Urban Legends, Folklore, Stephen King and Hammer Horror

Playing catch-up again, plenty of fun in this blog entry as my countdown of my 100 favorite horror movies continues.

  1. Sleepy Hollow – 1999

An all-star cast featuring Johnny Depp, Christina Ricci, Christopher Lee, Michael Gambon, Christopher Walken, Miranda Richardson, Michael Gough, and Ian McDiarmid tell the classic tale of the Headless Horseman – with a few Tim Burton twists of course. Ichabod Crane, a New York City policeman, goes to the burg of Sleepy Hollow to solve the mystery of the Headless Horseman (Walken). Stylized and stylish, this is an interesting take on Washington Irving’s original story. Murder, mayhem, witchery and a subdued Johnny Depp make for a fun movie.

  1. Candyman – 1992

I like pretty much anything from the mind of Clive Barker. Tony Todd gives his signature performance as the urban legend – the Candyman. Don’t say his name five times or the murderer with the hook-hand will appear. Virginia Madsen is her usual reliable self in this tale of folklore and legend. The sequels didn’t do much for me, they rarely do, but the original here is pretty good.

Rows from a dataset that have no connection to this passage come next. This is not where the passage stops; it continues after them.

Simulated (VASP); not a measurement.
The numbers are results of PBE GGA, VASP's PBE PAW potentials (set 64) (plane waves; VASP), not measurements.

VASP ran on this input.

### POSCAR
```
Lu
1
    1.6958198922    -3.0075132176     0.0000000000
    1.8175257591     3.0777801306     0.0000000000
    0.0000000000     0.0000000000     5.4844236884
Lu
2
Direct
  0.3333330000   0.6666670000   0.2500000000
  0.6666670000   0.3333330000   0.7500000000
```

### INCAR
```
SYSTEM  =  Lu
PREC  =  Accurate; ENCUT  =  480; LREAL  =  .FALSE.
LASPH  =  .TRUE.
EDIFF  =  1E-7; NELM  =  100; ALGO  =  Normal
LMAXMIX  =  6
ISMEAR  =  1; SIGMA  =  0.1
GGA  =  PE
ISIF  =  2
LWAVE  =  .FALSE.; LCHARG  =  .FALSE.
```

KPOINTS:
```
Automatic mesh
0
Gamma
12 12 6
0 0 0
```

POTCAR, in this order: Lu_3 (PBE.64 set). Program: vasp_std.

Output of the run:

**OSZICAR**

  1. The Exorcist III – 1990

If you like George C. Scott, you’ll like this film. Set some 15 years after young Regan McNeill was possessed by a demon, Scott’s William Kinderman takes up the fight against the devil and his servant. You’ll remember the Kinderman police detective character from the first film. Ed Flanders and Brad Dourif also star. This film features one of this best jump-scares I’ve ever seen in a horror film. You know it’s coming and it still gets you. That’s how good it is. Former basketball star Patrick Ewing and Fabio makes cameo appearances. Avoid Exorcist II – the Heretic. It’s awful.

  1. Angel Heart – 1987

Ah, Mickey Rourke before he got his face smashed in, Lisa Bonet before she went off the deep end and Robert de Niro star in this gritty take on Faust. Rourke plays a private detective hired by a mysterious man to track down a crooner named Johnny Favorite, who sold his soul to devil in exchange for fortune and fame. Favorite tried to outsmart the devil and extend his time on earth. Carnage leads to the truth and the devil gets his due. But I wouldn’t want to spoil it for you.

  1. Carrie – 1976

For my money, this is the best Stephen King adaptation of them all. Sissy Spacek, Piper Laurie, John Travolta, William Katt (Greatest American Hero), Amy Irving, Nancy Allen and P.J. Soles all star in this tale of the supernatural and kinetic rage. Shy, oppressed Carrie White is asked to the prom and a horrible prank leads to Carrie unleashing her telekinetic abilities on her fellow promgoers. The recent remake with Chloe Grace Moretz was passable but it didn’t have the believability of the characters of the original. Moretz didn’t fly as the bullied, repressed, tortured soul that Spacek pulled off wonderfully.

  1. The Shining – 1980

Jack Nicholson, Shelly Duval and the incomparable Scatman Crothers (Hong Kong Phooey) star in another Stephen King vehicle. If Carrie is the best adaptation, this is a close second. Nicholson goes cuckoo with cabin fever and terrorizes his family as they care for a snowbound hotel during the offseason. As a writer of some variety, I find the concept of writer’s block scary and fascinating at the same time. Jack spends a lot of time talking to folks who aren’t there as he decides to take their advice and murder his wife and young son.

  1. Taste the Blood of Dracula – 1970

This is another Hammer Studios Christopher Lee Dracula treat and it features buxom Linda Hayden and Ralph Bates. Three respectable business men decide to eschew their normally scheduled debauchery for something, new and different – resurrecting Dracula using his dried blood – kind of like freeze dried Taster’s Choice – only with deadly consequences. Of course the ceremony goes bad, Dracula goes on a bloody rampage, much cleavage is visible and the audience is highly entertained.

  1. Horror of Dracula – 1958

This is the Hammer Studios film that launched Hammer Horror and created a new icon as Dracula – Christopher Lee. Story adjustments aside (it’s not true to the book at all), Hammer launched it’s reboot of the Universal Gothic monsters with this and a new film legend was born. Michael Gough plays Arthur Holmwood and Peter Cushing begins his run as Van Helsing.